In trying to modify multiple Author-it topics (okay, 5,119 topics) with variable assignments, I have had to work with the XML output that Author-it exports.
To export to XML, you select a topic or multi-select topics, then right-click on the selection and choose XML > Save to file.
Turns out, Author-it outputs its XML encoded with UTF-16, but apparently most Windows applications understand UTF-8. When I tried to open my freshly export XML file, XML Copy Editor gave me an error.
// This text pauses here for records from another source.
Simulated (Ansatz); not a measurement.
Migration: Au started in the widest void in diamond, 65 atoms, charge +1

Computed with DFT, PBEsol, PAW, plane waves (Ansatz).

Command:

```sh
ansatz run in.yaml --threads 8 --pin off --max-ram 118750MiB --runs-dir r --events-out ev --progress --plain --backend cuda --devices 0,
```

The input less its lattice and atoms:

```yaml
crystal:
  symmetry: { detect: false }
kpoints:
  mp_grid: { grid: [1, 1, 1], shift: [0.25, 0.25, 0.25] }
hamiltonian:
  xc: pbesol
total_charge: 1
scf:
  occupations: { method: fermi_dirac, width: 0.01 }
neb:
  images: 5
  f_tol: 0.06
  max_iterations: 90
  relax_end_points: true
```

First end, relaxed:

So I had to discover how to convert the XML from UTF-16 encoding to UTF-8 (and you can’t just open it in Notepad on Windows and change the 16 to 8, there are other embedded characters indicating the encoding, and, well, it’s encoded.)
First, I used the identity transform documented many places, my favorite place being the XSLT Cookbook, to convert the Author-it output to UTF-8. Here’s the XSLT code for that:
<xsl:stylesheet xmlns:xsl="http://www.w3.org/1999/XSL/Transform" version="1.0"> <xsl:output encoding="utf-8"/> <xsl:template match="@*|node()"> <xsl:copy> <xsl:apply-templates select="@*|node()"/> </xsl:copy> </xsl:template> </xsl:stylesheet>
I just ran the above transform against the AuthorIT Objects.xml file I exported, using the Instant Saxon XSLT processor.
Then, I wanted to remove all <VariableAssigments> elements, effectively removing an entire node. Again, the identity transform (or copy transform) was effective. And, I learned that I had to identify the AuthorIT namespace thanks to this excellent helper article, Handling Default Namespaces on topxml.com.
<?xml version="1.0" encoding="UTF-8"?> <xsl:stylesheet xmlns:xsl="http://www.w3.org/1999/XSL/Transform" version="1.0" xmlns:ait ="http://www.authorit.com/xml/authorit"> <!--Match everything using identity copy--> <xsl:template match="@*|node()"> <xsl:copy> <xsl:apply-templates select="@*|node()"/> </xsl:copy> </xsl:template> <!--Remove all the VariableAssignment nodes--> <xsl:template match="ait:VariableAssignment"> <xsl:comment>Removed VariableAssignment element</xsl:comment> </xsl:template> </xsl:stylesheet>
This transform is pretty dangerous, though, because it’s taking away all the VariableAssignment elements, and you might have valuable metadata stored that you would quickly blow away. So use with care.
This workaround is likely also useful for DITA and XHTML files, because Author-it outputs its DITA and XHTML files as UTF-16. I haven’t investigated its usefulness for those areas, but a quick search on the Author-it-users group on Yahoo revealed that sometimes people want UTF-8 rather than UTF-16. So, I hope this helps.